Olivia, emerging from a long period of mourning after the deaths of her father and brother, instead becomes besotted with Orsino’s ardent young messenger. And when Viola’s brother turns up unexpectedly, confusions of identity and gender quickly follow, not to mention some underhand plotting below stairs. Don’t worry, it’s all easy to follow on stage.

Recent revivals have relocated Illyria in a Bollywood version of the post-British Raj or an Italian country garden of shadowy cypress glades. But none has had quite the spicy potency of Tim Sheader’s Open Air staging which sets the action in a forgotten Spanish colonial outpost in the 18th century, an island of misrule beset by marauding buccaneers; a dangerous land of voodoo cults and treasure-seeking villains, where anything can happen and probably will.

The grateful actress and emerging star at the heart of this lively production is the gorgeously sexy Sirine Saba as an initially frosty Olivia, an hispanic Condesa in black lace and funereal seclusion, but with a tell-tale fondness for puffing on a fragrant cheroot, and whose loins are stirred by the gallant wooing of Mariah Gale’s ardent young ‘Cesario’.

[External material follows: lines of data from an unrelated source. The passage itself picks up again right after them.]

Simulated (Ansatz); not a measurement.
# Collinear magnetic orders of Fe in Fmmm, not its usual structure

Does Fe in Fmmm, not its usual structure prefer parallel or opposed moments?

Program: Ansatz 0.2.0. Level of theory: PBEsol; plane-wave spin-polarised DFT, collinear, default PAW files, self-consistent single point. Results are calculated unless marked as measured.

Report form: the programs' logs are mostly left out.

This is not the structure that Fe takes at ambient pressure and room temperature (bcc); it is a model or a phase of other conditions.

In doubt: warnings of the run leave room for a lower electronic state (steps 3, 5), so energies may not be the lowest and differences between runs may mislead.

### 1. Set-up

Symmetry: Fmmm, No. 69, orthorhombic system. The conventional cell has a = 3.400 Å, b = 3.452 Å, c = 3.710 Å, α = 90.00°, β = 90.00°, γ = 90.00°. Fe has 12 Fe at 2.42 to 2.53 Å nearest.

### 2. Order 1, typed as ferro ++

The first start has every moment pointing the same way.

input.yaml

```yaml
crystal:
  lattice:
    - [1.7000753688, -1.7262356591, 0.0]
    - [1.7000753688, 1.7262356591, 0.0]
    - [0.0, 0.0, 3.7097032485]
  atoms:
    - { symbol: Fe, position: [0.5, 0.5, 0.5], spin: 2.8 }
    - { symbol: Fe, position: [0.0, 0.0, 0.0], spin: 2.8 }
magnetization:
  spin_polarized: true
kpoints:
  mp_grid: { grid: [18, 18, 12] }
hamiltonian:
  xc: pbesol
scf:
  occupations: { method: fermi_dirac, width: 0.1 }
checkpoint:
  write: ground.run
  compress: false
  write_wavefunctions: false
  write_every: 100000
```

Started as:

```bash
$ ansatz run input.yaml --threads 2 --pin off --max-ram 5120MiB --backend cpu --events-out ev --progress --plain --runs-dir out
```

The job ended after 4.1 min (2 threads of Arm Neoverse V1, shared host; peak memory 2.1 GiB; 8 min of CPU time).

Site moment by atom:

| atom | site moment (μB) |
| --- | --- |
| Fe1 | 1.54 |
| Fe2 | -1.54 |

Suffice it to say that James Millard, a name to watch and another rising star actor as Sebastian, is the delighted beneficiary of his sister’s wooing techniques, although his steamy coupling and marriage with Olivia is initially not without its problems and angry misunderstandings.

Gale herself, recently seen to triumphant effect in The Last Waltz season at the Arcola in east London, proves a fine verse speaker with a particularly ardent rendering of the ‘willow cabin’ speech in her opening scene with Viola.

But she also demonstrates a rare talent for knockabout comedy with a cheeky flying kick, aimed at the rump of Daniel Flynn’s Orsino, a careless doffing of her jacket as she gets down to the serious business of wooing, and some amusing sword play when challenged to a duel.

In this production, below stairs is not quite so potent, with a listless Sir Toby Belch from the usually reliable Desmond Barrit, and a compact, scholarly Aguecheek by James Loye, leaping about while peering at the world through Mr Toad horn-rims, rather than the tall, galumphing knight that Shakespeare’s description demands.

Perhaps due to cuts in the text, there also seems a smaller role than usual for Harriet Thorpe’s Maria, Olivia’s housekeeper. This fine actress recently caught critical eyes as a sumptuously blowsy chanteuse in the Brighton Rock musical at the Almeida last year. But here, while she still cuts a fine figure, her character seems sidelined and not finally required to answer for her cruel treatment of Malvolio, Olivia’s pompous butler.

All of this becomes unimportant given a triumphant performance by Martin Jarvis,whom international readers will more closely identify with the Just William and Wodehouse stories.

He plays Malvolio to wonderfully comic effect, getting a personal round for his witty rendering of the letter scene, and emerging as a gold-clad version of a Spanish torero, with cross-gartered yellow stockings that, for once, actually match the characterisation — designer Jessica Curtis’s perfect solution to an age-old problem that has puzzled theatrical costumiers for a century or more.

I also enjoyed Terence Wilton’s gravel-throated Antonio and the swashbuckling performance of Dominic Colchester’s piratical sea captain. But the performance of the evening comes from Simon Day, fondly remembered for his silly-ass aristocrat in the National’s Anything Goes, here in a dangerous voodoo version of the clown Feste who, at the close of a chilly press night, managed to enchant audiences with his delicious tenor rendering of “Hey. ho! The wind and the rain”, a moment of total theatrical magic.

And just for a moment reflect on the Open Air history of this play which opened theatricals in Regent’s Park back in 1932 with four matinee performances of a West End ‘black and white’ staging by Robert Atkins, starring Phyllis Neilson-Terry as Olivia, playing to rain-drenched audiences arranged on deckchairs! Nice to see that the 1932 playbill demands audiences not to throw their programmes down, but deposit them in the litter baskets provided by HM Office of Works!